American Express Co. said Thursday a big jump in its cardholders' spending helped its first-quarter earnings more than double to $885 million.
American Express, which set aside less money for losses on its credit cards, joined the nation's big banks in reporting improvement in credit-card operations. It said cardholder spending rose 16 percent, rebounding strongly from the recessionary lows of last year.
For the three months ended March 31, American Express reported a profit of $885 million, or 73 cents per share, compared with $437 million, or 31 cents per share, a year earlier. Revenue rose 11 percent, to $6.6 billion from $5.93 billion last year.
That result beat forecasts. Analysts surveyed by Thomson Reuters expected a profit of 64 cents per share on revenue of $6.34 billion.
Shares of American Express rose 77 cents, or 1.6 percent, to $47.54 in after-hours trading. It ended the regular session at $46.77.
While the company saw increased spending, American Express CEO Kenneth I. Chenault also said, "throughout the industry and at American Express we saw further signs that consumers are managing their post-recessionary finances more cautiously."

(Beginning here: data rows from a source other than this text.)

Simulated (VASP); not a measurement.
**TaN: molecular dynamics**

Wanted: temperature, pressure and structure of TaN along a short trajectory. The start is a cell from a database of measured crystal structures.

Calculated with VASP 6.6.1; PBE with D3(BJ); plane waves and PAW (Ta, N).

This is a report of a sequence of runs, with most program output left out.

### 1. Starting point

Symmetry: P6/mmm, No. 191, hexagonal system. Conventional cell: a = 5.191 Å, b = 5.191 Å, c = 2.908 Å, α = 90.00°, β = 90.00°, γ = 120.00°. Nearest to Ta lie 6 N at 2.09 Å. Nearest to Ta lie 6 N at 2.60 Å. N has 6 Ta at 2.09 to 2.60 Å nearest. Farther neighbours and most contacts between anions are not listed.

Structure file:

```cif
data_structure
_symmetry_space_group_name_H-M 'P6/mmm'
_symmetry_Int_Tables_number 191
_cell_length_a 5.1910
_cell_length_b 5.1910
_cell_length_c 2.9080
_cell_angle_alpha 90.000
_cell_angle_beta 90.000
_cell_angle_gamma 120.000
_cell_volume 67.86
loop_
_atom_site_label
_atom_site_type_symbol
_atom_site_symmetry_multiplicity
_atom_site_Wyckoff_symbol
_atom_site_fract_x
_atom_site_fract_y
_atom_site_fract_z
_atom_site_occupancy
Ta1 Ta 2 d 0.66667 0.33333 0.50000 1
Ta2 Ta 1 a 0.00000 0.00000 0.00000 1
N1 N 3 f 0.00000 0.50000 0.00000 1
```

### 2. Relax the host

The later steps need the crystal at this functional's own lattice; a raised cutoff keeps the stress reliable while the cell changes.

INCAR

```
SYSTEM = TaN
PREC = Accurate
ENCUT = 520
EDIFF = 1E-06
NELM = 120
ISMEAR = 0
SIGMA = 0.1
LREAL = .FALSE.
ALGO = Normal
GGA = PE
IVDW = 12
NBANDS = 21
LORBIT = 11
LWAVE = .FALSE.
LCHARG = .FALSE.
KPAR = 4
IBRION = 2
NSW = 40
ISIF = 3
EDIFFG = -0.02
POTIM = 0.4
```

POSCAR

The company sounded more upbeat than it did after the fourth quarter. But it also said it was facing some of the challenges it was dealing with then: high unemployment and the uncertain legislative environment. The federal government recently passed new credit-card regulations.
The company said the biggest turnaround in spending came from corporate cardholders and banks that issue cards on its network. Consumer and small business volumes also rose in part because of strength in travel, entertainment and other discretionary categories.
The company said it raised spending on marketing and promotion back to pre-recessionary levels.